A strong Oscar speech has many rewards

When I watch the Academy Awards on February 27, my focus will stray from fashion or wondering why Ricky Gervais isn't hosting the show.

When I watch the Academy Awards on February 27, my focus will stray from fashion or wondering why Ricky Gervais isn't hosting the show. (Actually, I probably will think about that. He was brilliant at the Golden Globes, wasn't he? Oops. Talk about straying.) I'll be fixated on the acceptance speeches.

In my February issue print column, I offered Martin Luther King's famous “I Have a Dream” speech, as well as President Obama's recent oratory tour de force in Tucson, AZ, as examples of the communications impact speeches can possess.
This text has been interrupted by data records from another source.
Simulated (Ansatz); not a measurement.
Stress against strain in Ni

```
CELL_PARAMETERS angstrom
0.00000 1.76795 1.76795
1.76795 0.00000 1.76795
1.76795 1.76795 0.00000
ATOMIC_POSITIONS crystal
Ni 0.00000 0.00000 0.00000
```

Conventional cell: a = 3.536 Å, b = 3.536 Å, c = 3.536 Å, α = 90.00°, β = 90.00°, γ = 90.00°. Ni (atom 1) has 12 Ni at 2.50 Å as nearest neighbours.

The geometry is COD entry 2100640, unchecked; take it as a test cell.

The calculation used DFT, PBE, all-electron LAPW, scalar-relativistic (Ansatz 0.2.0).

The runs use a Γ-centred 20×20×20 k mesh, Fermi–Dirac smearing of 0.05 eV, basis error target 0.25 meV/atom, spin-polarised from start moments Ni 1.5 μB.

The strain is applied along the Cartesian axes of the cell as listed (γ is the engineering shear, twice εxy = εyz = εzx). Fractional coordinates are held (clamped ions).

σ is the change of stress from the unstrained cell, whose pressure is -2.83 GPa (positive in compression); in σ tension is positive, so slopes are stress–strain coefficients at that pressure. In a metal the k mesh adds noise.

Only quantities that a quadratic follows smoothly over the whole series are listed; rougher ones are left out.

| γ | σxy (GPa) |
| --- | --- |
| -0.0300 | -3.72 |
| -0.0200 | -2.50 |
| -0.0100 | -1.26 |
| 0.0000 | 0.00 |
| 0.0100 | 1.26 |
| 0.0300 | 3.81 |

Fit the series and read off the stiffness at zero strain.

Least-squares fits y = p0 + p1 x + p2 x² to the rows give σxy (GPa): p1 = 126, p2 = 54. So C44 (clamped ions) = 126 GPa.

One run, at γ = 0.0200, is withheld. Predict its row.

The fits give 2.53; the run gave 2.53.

Obviously, Oscar speeches are not in the stratosphere of importance as the two I highlight above. However, in the world of personal brands – something actors should seriously consider – these are unique opportunities to connect with the public. Conversely, they could be harmful to any reputation if butchered badly enough on some level.

Let's take a trip back to 2001. Julia Roberts won her only Best Actress Oscar for Erin Brockovich. Upon accepting the accolade, she laughed incessantly. Hyena-like guffawing. What was so funny? I still haven't a clue.

A bit later, she wanted to continue speaking past her allotted time. It is common for Academy Award winners to run long with speeches. In such cases, the show orchestra is instructed to start playing to prompt the celebrity to wrap it up quickly. Roberts was having none of that, which is actually fine, except calling the conductor “Stick Man” and telling him to put his stick down is not exactly the most respectful way to do it. Overall, she came off as incredibly aloof and entitled.

As a quick contrast, when Adrien Brody won his Best Actor Oscar in 2003 for The Pianist, he also requested more time to speak. His words were along the lines of: “Cut it. I'll only get one shot at this, so…” Ah, humility. And he didn't insult anyone.

My favorite speech was in 2005, when Jamie Foxx won Best Actor for Ray. He teared up, but just a little. He acknowledged the importance of the moment to him as an African American, but he did not dwell. He was genuinely funny, but appropriately so. His best line, though, was thanking his daughter, who was sitting next to him the whole evening, for telling him just before the winner was announced that “he was still good” no matter the outcome.

Foxx owned Hollywood's elite for that moment, but he was relatable to the general public. And though he surely prepared words before the event, he came off as refreshingly natural. That performance was nearly as powerful as the one for which he won the honor. For our purposes, perhaps it was even better.